RE: auto-detecting the character encoding of an uploaded file

  >For all these, it's not too difficult. Shift-JIS uses bytes in
  >the 0x80-0x9F range, and has specific patterns. If there are
  >only very few characters outside us-ascii, it may not work,
  >but with more non-us-ascii characters, the probability
  >of success is going up very quickly.
  Shift-JIS represent the trailing bytes of double byte in 0x40-0xF0 range (
  only the leading byte is in high ASCII range ) . Also the Hankaku (single
  byte) Kana is represented as single byte in the high ASCII range. A
  Japanese
  text in Shift-JIS contains single byte kana and Kanji characters can be
  misinterpreted as Latin-1
  -Vinod
  -----Original Message-----
  From: Martin Duerst [mailto:duerst@w3.org]
  Sent: Wednesday, September 05, 2001 6:36 PM
  To: vinod@filemaker.com; Lenny Turetsky; W3intl (E-mail)
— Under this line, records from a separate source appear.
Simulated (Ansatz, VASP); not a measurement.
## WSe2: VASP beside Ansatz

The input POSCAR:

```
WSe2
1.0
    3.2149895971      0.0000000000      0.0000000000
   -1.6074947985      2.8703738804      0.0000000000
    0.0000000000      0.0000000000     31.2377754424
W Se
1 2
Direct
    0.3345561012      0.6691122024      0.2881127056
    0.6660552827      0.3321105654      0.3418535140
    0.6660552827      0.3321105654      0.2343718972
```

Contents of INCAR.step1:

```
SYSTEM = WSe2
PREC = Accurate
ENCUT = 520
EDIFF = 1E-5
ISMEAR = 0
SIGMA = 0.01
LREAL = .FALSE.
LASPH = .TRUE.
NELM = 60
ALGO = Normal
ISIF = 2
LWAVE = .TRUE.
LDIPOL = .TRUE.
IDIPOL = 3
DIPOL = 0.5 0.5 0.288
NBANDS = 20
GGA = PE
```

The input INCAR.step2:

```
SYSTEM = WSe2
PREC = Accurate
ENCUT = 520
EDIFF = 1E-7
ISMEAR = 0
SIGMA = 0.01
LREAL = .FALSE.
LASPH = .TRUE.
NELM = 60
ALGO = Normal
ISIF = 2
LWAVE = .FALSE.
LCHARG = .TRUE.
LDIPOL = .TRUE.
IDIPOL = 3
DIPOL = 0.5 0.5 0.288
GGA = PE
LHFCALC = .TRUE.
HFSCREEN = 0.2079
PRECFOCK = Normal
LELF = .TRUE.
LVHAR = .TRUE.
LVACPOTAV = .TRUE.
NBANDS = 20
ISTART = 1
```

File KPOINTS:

  Subject: RE: auto-detecting the character encoding of an uploaded file
   
  At 13:51 01/09/05 -0700, Vinod Balakrishnan wrote:
  >Lenny ,
  >
  >Just some thoughts.
  >
  >Since you have mentioned Shift-JIS,
  As a charset, spelled shift_jis (case doesn't matter, but the underscore
  does).
   
  >there is no guarantee that every other
  >byte in UTF-16 is zero especially for non-us systems like
  Japanese/European
  >.
  No. But if you see even a single zero byte, then the chance that the
  document is in UTF-16 is very high.
   
  >Also there is no significance for BOM for UTF-8, which means not all
  >applications will add a BOM for the UTF-8 text.
  Yes indeed, for many reasons, adding a BOM to UTF-8 texts is
  discouraged. Detecting UTF-8 is easy enough without a BOM.
   
  >Finally, I don't think we
  >can come up with an auto-detect algorithm for detecting
  >Latin-1/UTF-*/Shift-JIS.
  For all these, it's not too difficult. Shift-JIS uses bytes in
  the 0x80-0x9F range, and has specific patterns. If there are
  only very few characters outside us-ascii, it may not work,
  but with more non-us-ascii characters, the probability
  of success is going up very quickly.

  Regards, Martin.